Almost all regulations passed by the state legislature require a state agency to take a corresponding action. 

According to the new Executive Director of Unshackle Upstate, some agencies are overburdened and understaffed, which is one reason for bureaucratic drag. 

"The idea that every single law that’s enacted is to protect consumers is laudable, however, that’s not the reality," Justin Wilcox told Capital Tonight

He shared one example regarding New York State-licensed mortgage banks which compete with federal institutions.

"If one of those federal mortgage originators wants to come work for a New York mortgage originator, they will need three months (of vetting), because of New York’s bureaucracy," Wilcox explained. "New York takes forever because the regulatory agencies are overburdened. They aren’t able to perform the functions they have to do."

The upshot? 

"You’re driving these mortgage banks out of business in New York, because it takes three months to do in New York what Florida does in seven days," according to Wilcox.

Wilcox is the head of Unshackle Upstate, a coalition that advocates for "fiscally responsible policies that support a vibrant upstate economy."

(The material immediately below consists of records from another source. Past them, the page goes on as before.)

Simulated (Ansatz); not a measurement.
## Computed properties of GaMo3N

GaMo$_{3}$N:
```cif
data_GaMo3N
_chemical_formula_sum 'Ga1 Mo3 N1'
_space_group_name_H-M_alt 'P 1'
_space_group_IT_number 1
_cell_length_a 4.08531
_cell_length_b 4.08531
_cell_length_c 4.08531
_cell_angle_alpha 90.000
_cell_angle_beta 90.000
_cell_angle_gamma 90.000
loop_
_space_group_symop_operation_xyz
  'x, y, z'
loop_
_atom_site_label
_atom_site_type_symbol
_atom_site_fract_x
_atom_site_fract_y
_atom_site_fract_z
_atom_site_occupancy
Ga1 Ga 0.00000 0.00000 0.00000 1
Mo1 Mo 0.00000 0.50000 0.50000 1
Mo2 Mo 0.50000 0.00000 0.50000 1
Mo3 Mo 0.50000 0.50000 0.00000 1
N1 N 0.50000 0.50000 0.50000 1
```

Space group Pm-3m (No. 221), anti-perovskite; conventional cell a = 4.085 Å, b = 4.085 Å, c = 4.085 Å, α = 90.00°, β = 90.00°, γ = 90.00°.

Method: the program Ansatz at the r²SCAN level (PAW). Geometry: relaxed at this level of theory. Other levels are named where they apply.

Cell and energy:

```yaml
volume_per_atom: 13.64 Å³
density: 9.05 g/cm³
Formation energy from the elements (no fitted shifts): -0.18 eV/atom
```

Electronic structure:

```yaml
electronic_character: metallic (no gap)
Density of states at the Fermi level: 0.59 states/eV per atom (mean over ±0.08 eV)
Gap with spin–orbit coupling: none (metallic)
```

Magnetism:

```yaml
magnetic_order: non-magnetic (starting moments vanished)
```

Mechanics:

Here’s his take on where New York is currently:

"We are caught in a downward spiral. We are overtaxed and we have agencies and programs that don’t live up to their intended purposes as a result of years of sweeping funds from them," he told Capital Tonight. "The environment is not conducive to growth. We have people leaving New York, thus reinforcing this negative cycle by increasing the burden on those that remain. The good news is the legislature can alter our course without additional taxation and spending by implementing many of items in our pro-growth agenda."

Wilcox is in his final year as a Monroe County legislator. He's also the owner of a small roofing company, although he said very rarely does he 'still roof.'  

Perhaps more beneficial to his success in Albany is his background as a legislative director to former Assembly Majority Leader (now Congressman) Joseph Morelle. 

"I had a perfect window into how things work in Albany," Wilcox said. "One of the things I learned from Assemblyman Morelle was that it didn’t matter if someone in the room was advocating for issues that Republicans cared about or that Democrats cared about. It was just listen, ask good questions, and let data drive the decisions."

Wilcox will have his work cut out for him this session as New York faces duel crises in both healthcare and the economy.

"We want to ensure that New York recovers in a way that promotes growth for our small businesses and their employees. The last thing we need right now is to create additional incentives for people and businesses to continue leave the state," he said.

Among Unshackle Upstate’s priorities are Scaffold Law reform, unemployment insurance reform, and expanding infrastructure projects, including broadband and roads and bridges.